If childhood memories could be distilled into pure energy, they would probably seem as radioactive as the golden glow emitted from the spray-painted wheat fields of The Reflecting Skin. Otherworldly, easily seen from a distance and something that would likely be burned upon our retinas if stared at long enough. But, in the instance we happen to all be vampires, this vibrancy would also be something for us to recoil from. And that’s something that seems worth considering when the world we are being shown here is haunted by childhood trauma. No matter what side of the light we think we live in, there is no telling who may get burned. And who may be bitten.
This is where the horror in Phillip Ridley’s film will reside, inside of all the terrifying contradictions of our earliest years, where the adult world slowly begins to come into view and we only have our fables and our imaginations to make sense of what we see ourselves being unwillingly pulled towards. Not only does it heighten these disorienting feelings by bathing its view of childhood in a summer brightness, a magic hour all of us would likely feel comfortable curling back up in if afforded the chance.

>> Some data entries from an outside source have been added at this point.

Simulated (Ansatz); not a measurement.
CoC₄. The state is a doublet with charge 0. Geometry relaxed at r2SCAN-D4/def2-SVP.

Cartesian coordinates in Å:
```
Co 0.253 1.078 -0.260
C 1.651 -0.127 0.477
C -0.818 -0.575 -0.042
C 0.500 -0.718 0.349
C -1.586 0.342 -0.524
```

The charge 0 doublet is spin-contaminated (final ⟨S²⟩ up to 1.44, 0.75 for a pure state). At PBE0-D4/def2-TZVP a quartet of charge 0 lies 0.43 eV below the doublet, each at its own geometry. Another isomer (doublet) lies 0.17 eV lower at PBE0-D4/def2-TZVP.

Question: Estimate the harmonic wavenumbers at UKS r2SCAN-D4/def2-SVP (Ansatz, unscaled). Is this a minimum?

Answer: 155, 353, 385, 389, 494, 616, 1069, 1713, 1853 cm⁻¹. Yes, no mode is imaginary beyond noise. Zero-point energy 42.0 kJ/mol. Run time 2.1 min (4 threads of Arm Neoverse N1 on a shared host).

But, it also fills this vision with such a scorching light it can’t help but deepen the kinds of shadows where the belief in such things as vampires can thrive. Whether or not we still believe in these things is irrelevant, what matters is there was a time in our life when we had to. The Reflecting Skin invites us to peek into the tomb where this not yet dead memory still lives, and reminds us how frightening the real world really is by showing us the many ways we resist the reality of it when we are younger.
As a result, its vision of childhood seems a suffocating thing, long mummified, regardless of all the light it allows in. It is not a depiction of youth that dreams of the future. Instead, it wallows in its smell of dead flies and dust. And as the old bandages it has been swaddled in begin to crack, it leaves only a musty cloud for us mortals to breath in. It would be a wonderful perfume for all of the vampires out there, if not for how much of that pesky sunlight is lingering about.
For fans of horror, it is a good thing to finally come upon a film that does not pander exclusively to the terrors we find in the night and in the darkness. The Reflecting Skin instead stares at its monsters dead on, fully illuminated, because it clearly hopes its audience will wither like an ant beneath its unflinching point of light.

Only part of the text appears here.